Cornish: Ke
French: Ké
Kea was a British saint from the Hen Ogledd (‘Old North’) in the late fifth century. He is known through an incomplete play from the sixteenth century, Beunans Ke (‘The Life of St. Ke’) which is to be found in the National Library of Wales. He is also known through a lost Latin hagiography written in the seventeenth century by Maurice of Cleder.
He is said to be the son of a king named Lleuddun Luyddog of Lothian, serving as a bishop in North Britain before he became a hermit. From Scotland he went to Wales and then further south, and he founded churches at Street, Somerset and Landkey in Devon. He settled in Cornwall in a place which subsequently was named Kea, after him.
The Cornish king, Teudar, was hunting a deer, which Kea sheltered, and for this the king harassed him by confiscating his oxen. Kea then plowed his soil by using the deer. He later traveled to Cleder in Brittany, where he eventually died.

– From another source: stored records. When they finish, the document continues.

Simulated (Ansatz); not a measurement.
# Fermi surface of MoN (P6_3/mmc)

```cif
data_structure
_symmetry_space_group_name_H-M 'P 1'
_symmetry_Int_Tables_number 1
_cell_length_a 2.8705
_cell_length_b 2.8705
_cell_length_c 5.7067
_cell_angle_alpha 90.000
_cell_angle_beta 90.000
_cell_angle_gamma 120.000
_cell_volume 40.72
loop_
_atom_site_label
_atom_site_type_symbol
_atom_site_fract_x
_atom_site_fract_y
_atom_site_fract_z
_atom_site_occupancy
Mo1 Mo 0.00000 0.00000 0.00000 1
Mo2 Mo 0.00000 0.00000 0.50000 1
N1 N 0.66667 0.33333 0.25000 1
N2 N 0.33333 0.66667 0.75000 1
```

Kea was called from Brittany before the battle of Camlann to negotiate a peace between Mordred and his uncle, King Arthur, but arrived too late. He criticized Guenevere for her adultery with Mordred and persuaded her to take the veil.
There’s a section in Beunans Ke which describes Arthur’s conflict with Lucius Hiberius, the Roman emperor, and Mordreds subsequent treachery.